Brian Quinn, a former touring pro now in his llth season as head men’s coach at Philadelphia’s Temple University, is part of a new corporation formed to acquire Plymouth Country Club in Plymouth Meeting, Pa., which will now be rebranded as The 1912 Club, in recognition of the year it was founded. The club features a William Flynn-designed golf course that will now be renovated under the direction of Ron Prichard.
Brian Quinn, the head Men’s Golf Coach at Temple University in Philadelphia, joined with another principal partner to purchase Plymouth Country Club in Plymouth Meeting, Pa., The Temple News reported. The purchase of the 127-acre country club in Plymouth Meeting, Pa., was approved unanimously by members in late March.
Quinn and his partners formed a corporation, 1912 Club LLC, to buy the club, which will now be renamed The 1912 Club, in recognition of the year it was founded. The purchase price was not disclosed.
The property features a William Flynn-designed golf course and will now serve as the home course for Temple men’s and women’s golf.
Quinn, who is in his 11thseason as Temple’s men’s coach, was a four-year letterwinner for the school from 1987 through 1990, and then competed as a professional golfer for 16 years, winning 17 professional tournaments while playing in the U.S. as well as on the Asian PGA, South African PGA and South American PGA tours.

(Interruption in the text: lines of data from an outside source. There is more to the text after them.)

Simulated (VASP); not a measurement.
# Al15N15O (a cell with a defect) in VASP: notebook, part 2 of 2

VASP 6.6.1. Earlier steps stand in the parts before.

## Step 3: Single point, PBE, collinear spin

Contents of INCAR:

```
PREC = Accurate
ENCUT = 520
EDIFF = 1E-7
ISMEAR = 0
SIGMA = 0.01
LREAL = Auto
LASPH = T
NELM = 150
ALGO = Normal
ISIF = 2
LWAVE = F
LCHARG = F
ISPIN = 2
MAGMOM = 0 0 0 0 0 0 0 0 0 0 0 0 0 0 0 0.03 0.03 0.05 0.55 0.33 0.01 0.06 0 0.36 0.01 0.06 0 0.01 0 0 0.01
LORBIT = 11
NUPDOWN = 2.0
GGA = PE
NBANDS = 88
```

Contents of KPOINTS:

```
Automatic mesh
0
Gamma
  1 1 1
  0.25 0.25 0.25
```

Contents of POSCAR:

Quinn is also currently the Director of Instruction at the BQ Golf Academy in Conshohocken, Pa., and one of the attractions of becoming part of the group that purchased Plymouth CC, he told The Temple News, is that it’s only about a 10-minute drive from the academy’s facilities.
“BQ will still be open for the present time,” Quinn told The Temple News. “We are going to be building a state-of-the-art practice facility at The 1912 Club coming in October as well.”
The new 1912 Club will also see a major restoration of the 6,608-yard, 18-hole championship course designed by Flynn, who also designed the course at Southhampton, N.Y.’s Shinnecock Hills Golf Club that will host the U.S. Open in June, as well as Merion Golf Club’s East Course and courses at Lancaster (Pa.) Country Club, The Country Club in Brookline, Mass., and Cherry Hills Country Club in Denver, Colo.
For the renovation at the 1912 Club, architect Ron Prichard will head the project. Prichard has restored other prominent courses in the Philadelphia area, including a 2003 project for the Donald Ross-designed course at Aronimink Golf Club in Newtown Square, Pa., which will host the BMW Championship to end the FedExCup playoffs this September, and the 2027 PGA Championship.
Quinn’s uncle is a member of Worcester (Mass.) Country Club, the first host of the Ryder Cup Tournament in 1927, and Prichard also redesigned that course, Quinn told The Temple News.
“Ron went up there and did magical work,” Quinn said. “Seeing it firsthand, I knew that he would be the guy for us. We are really excited about his vision, and I have some vision, too, of what I want to see.”
“I’ve done a lot of work [at Plymouth CC] over the years with my playing lessons and other things, and it was time for a change there,” Quinn added about his involvement with the purchase of the club. “A few members approached me about it, and we went from there.”
“This has honestly probably been about a year in the making,” he said. “We are really excited to do a lot of changes on the clubhouse and the golf course. We are spending a lot of money to enhance all facets of the facility.”
Quinn’s Temple teams have practiced at the Plymouth CC facility for about seven years, and Quinn thinks it will now serve as “a great setup for the kids.”
“What I hope to utilize the golf course for, outside of this, is to have a top-notch college golf tournament here,” he told The Temple News. “Once we get all of the [improvements] done, I think that will be very exciting.”
Although having a course to call home could be a recruiting tool, Quinn told The Temple News that he won’t talk about it with future prospects.
“I don’t want to be the guy who’s like, ‘Oh, I own this golf course,’ or, ‘This is my place,’” Quinn said. “That’s not my style. But it is Temple’s home, and has been our home.”
Now, as a coach, instructor and country club owner, Quinn told The Temple News that he will strive to increase access to the game. One of the biggest flaws of country club golf, he said, is that young golfers can’t get onto a course until 2 or 3 p.m. and that they run into other restrictions imposed on juniors at private clubs.
As The 1912 Club, Quinn told The Temple News, he hopes to have a club with a much more family-oriented atmosphere.
“Golf is a great sport but I want it to grow, and you have to do that from [when players are] very young kids, giving them the opportunity to play,” he said.
To that end, The 1912 Club also plans improvements to its 30,000-sq. ft. clubhouse, banquet facility, tennis and swimming pool area. And it will also do more to promote its tennis instructor, former Temple University star Fazal Syed, who was recently honored as the 2017 Middle States Professional of the Year by the United States Tennis Association.